Then I'm planning on pouring some colored Aluminite into the cavities, and let it harden.
Then I'll turn the spindles round.

My plan is to have a round spindle, with some colored spots, or decorations on each side.

My question is, what substance would be best, for pouring into those cavities?
I know Aluminite colors well, and turns fine, but it's expensive. Like $160 for 2 gallons.
Would epoxy be better?
Some other substance that colors well, and turns/sands well?

The walnut is dry.

Thoughts?

dirk martin
07-30-2013, 10:52 PM
Maybe Polyester Casting Resin?
It seems to be cheaper than Aluminite.
Any advantages that anyone can thing of, of using Aluminite, over Polyester Resin?

John M. Smith
07-31-2013, 5:51 AM
Poly resin shrinks when it cures. Not good with wood.

Bruce Pratt
07-31-2013, 12:18 PM
System 3 two part epoxy + inlace pigments

dirk martin
07-31-2013, 5:44 PM
John, the voids I'm making will be oval. Oval's about 2" long, and 1" wide, and 7/8" deep.
If I fill the oval, I'm ok with the poly resin shrinking down to about 3/4".
Do you think it would shrink more than that?

Or, do you think I'd be better off going with the 2 part epoxy, like Bruce recomends?
Is epoxy cheaper than poly resin?

dirk martin
07-31-2013, 10:04 PM
I did some more research on System 3 epoxy.
Looks like it takes 3 to 5 days to cure.
I need to sand the wood/epoxy, after it's cured.
Also, I'm making dozens and dozens of these wooden objects that I'll be pouring the epoxy into, over the course of a few months.
Having to wait 3-5 days each time, is really going to drag the process out.
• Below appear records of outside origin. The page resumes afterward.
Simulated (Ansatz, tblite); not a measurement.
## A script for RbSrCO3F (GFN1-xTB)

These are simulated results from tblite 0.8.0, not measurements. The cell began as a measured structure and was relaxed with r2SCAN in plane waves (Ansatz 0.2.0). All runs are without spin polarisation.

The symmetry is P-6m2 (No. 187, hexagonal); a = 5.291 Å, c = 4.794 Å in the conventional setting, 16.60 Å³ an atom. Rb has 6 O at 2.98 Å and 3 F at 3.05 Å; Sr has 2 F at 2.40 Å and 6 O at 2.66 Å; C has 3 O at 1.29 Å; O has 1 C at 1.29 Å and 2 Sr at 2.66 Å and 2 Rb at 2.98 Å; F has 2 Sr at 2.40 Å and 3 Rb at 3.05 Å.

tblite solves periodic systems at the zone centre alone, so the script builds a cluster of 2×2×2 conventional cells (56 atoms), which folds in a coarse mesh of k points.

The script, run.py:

So, I think I'm gonna look back at the Poly Resin.
Shrinkage shouldn't be too much of a problem for me, as long as it isn't too bad.

Can someone tell me what type of pigments are used to color poly resin?

James Combs
07-31-2013, 10:40 PM
Your best bet is to use Alumilite, it has a very good affinity for wood. It actually bonds at a cellar level and does not shrink. PR used as you describe may actually lift away from the wood at the ends of the ovals.

Edit: Another advantage to Alumilite is that there is no odor.

robert baccus
07-31-2013, 11:39 PM
I think you may be making this too hard. Aluminite is a poly based resin--listed on their MSD sheet. All the above named resins will stick to wood and everything else not waxed. Poly resin does not shrink or we would all have very funny looking boats and bathtubs. These resins especially like to stick to fingers, lathes, doorknobs ect.

dirk martin
08-01-2013, 12:20 AM
So, basically, Robert, Poly Resin does not shrink. Is John incorrect, in post #3 of this thread?


James, Alumilite may not have an odor, but do you now if it still gives off dangerous fumes? Just curious.
Carbon Monoxide doesn't have an odor, either.

Alan Trout
08-01-2013, 8:18 AM
Polyester resins shrink. Polyurethane resins do not. And yes some of the Alumilites give off dangerous fumes in the form of isocyanates which can be very dangerous.

dirk martin
08-01-2013, 2:44 PM
And Alumilite is a Polyurethane ?

robert baccus
08-01-2013, 11:55 PM
Polyester resin is a very general term. Improperly mixed(hardener or temperature) can do anything from ignition to turning to rubber but properly used is not subject to changing dimensions. Almost all noncritical fiberglass products are made from it. Very sensitive to temperatures when mixing--I have several brushes permanently mounted in cans of hard plastic. For very highend products this resin and fiberglass can both be changed to stronger ingredients.